Well, I don't think you have time for me to elaborate. Remember, even though I haven't been an active politician for some years, I still have all of the problems that go with being a politician. I don't want somebody to have to get up and say, “Listen, there are three things every politician or ex-politician should know, and that is: stand up, speak up, and shut up.” So I'll be very short.
Clare Backman has been one of the most effective leaders in the fish farm industry in trying to find ways to minimize the impact of fish farms on wild fish and on the environment. As far as we're concerned, he should get very high praise for that.
Now, in terms of the details of what needs to be done to achieve some of these things, we don't have time to go into all of that here. But it has to be done in collaboration with the science, the industry, first nations, environmentalists, and ultimately--ultimately--there has got to be a recognition on the part of both the Government of Canada and the Province of British Colombia that without coming along and changing the Constitution, by agreement both the province and the federal government can work out ways to do everything that we've been talking about.
I don't believe for one minute that it can all be done just under the constitutional authority of the Department of Fisheries, and I certainly don't think it can be done under the administrative authority of the province alone. They have to work together.

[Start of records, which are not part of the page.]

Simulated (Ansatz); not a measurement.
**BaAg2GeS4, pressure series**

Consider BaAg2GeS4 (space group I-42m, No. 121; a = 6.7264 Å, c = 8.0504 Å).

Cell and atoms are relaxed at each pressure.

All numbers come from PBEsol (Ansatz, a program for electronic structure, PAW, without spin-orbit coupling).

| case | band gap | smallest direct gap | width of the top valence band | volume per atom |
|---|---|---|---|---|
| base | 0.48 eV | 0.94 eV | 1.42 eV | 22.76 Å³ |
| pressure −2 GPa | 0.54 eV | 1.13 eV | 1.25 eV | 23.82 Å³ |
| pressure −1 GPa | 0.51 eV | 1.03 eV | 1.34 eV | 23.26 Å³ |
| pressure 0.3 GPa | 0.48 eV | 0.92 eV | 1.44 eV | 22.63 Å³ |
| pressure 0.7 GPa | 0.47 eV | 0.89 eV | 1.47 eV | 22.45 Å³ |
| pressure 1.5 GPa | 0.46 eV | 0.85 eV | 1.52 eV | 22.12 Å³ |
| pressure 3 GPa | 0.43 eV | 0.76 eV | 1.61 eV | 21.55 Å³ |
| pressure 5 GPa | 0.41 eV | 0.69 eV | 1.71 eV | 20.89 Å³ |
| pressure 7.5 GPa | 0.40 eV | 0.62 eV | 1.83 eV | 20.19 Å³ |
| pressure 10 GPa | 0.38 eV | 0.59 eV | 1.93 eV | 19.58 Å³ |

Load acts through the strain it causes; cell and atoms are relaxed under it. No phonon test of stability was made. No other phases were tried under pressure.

But John Weston, in short answer, what we tried to do with the establishment of the science advisory committee was to say to them, okay, now go out and collaborate with everybody in order to get the maximum input so that the reports you give us will be accurate and will have taken into account the sometimes very different views of some very able people.
That's the best I can do to a complex question; we can't get into all the detail. But collaboration is absolutely essential.